James Brown, who grew up in Augusta, was one of the most influential musicians of the last half of the twentieth century. An original artist, fascinating showman, and tireless performer, Brown achieved legendary status, inspiring a generation of younger musicians. An inductee into both the Georgia Music Hall of Fame and the Rock and Roll Hall of Fame, he created a solid body of work that has withstood the passage of time and popular music trends.
Born in a one-room shack in the country outside Barnwell, South Carolina, on or around May 3, 1933 (although some sources give different dates), Brown grew up in severe poverty. His mother left the family when he was four, and when he was five his father and aunt moved with him to Augusta, Georgia. There, in a roadhouse on U.S. 1, Brown was brought up by two aunts while his father worked a series of odd jobs and appeared only sporadically. As a boy Brown also worked a variety of jobs and began to develop an interest in music, learning to play the drums, piano, and guitar. He won singing awards in several local talent shows.

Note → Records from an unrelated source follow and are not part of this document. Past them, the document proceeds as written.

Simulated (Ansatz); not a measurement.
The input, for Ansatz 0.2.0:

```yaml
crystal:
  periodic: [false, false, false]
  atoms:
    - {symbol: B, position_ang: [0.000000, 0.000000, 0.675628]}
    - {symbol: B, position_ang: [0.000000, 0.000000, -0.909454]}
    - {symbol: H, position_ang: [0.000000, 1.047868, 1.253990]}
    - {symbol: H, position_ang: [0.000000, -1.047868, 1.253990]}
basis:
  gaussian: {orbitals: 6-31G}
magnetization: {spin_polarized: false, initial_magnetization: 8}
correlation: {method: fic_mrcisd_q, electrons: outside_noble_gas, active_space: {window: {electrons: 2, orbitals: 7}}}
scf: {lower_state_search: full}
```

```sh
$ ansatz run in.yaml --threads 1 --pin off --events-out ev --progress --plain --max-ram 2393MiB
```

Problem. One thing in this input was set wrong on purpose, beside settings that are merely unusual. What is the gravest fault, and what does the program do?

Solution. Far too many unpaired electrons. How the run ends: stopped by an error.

When he was fifteen Brown was caught committing petty theft and was sentenced to eight to sixteen years in juvenile prison. While incarcerated, first in Rome and then in Toccoa, he formed a gospel group and earned the nickname “Music Box.” He appealed to the parole board and was released shortly after his nineteenth birthday. He stayed in Toccoa, where he married and continued to make music, both gospel and rhythm and blues, with other local players. His band, the Flames, began to tour in the area. A Little Richard show in Toccoa convinced Brown and the Flames that they should move to Macon, Little Richard’s home and a lively music center. A talent scout for King Records, based in Cincinnati, Ohio, heard a demo tape by Brown and the “Famous Flames.” He sought them out, found them playing a show at a little club outside Milledgeville, and signed them to record for King.
Brown’s first single,”Please Please Please,” was released March 3, 1956. It was a major hit, going to number six on the rhythm and blues charts. Brown continued recording singles and scored a number one hit in 1958 with “Try Me.” He and the Flames began a relentless touring schedule, earning Brown the epithet “the hardest-working man in show business.” He developed a high-energy, dramatic stage show that thrilled audiences. The concert album Live at the Apollo, released in January 1963, captured the excitement of the shows and became a best-seller.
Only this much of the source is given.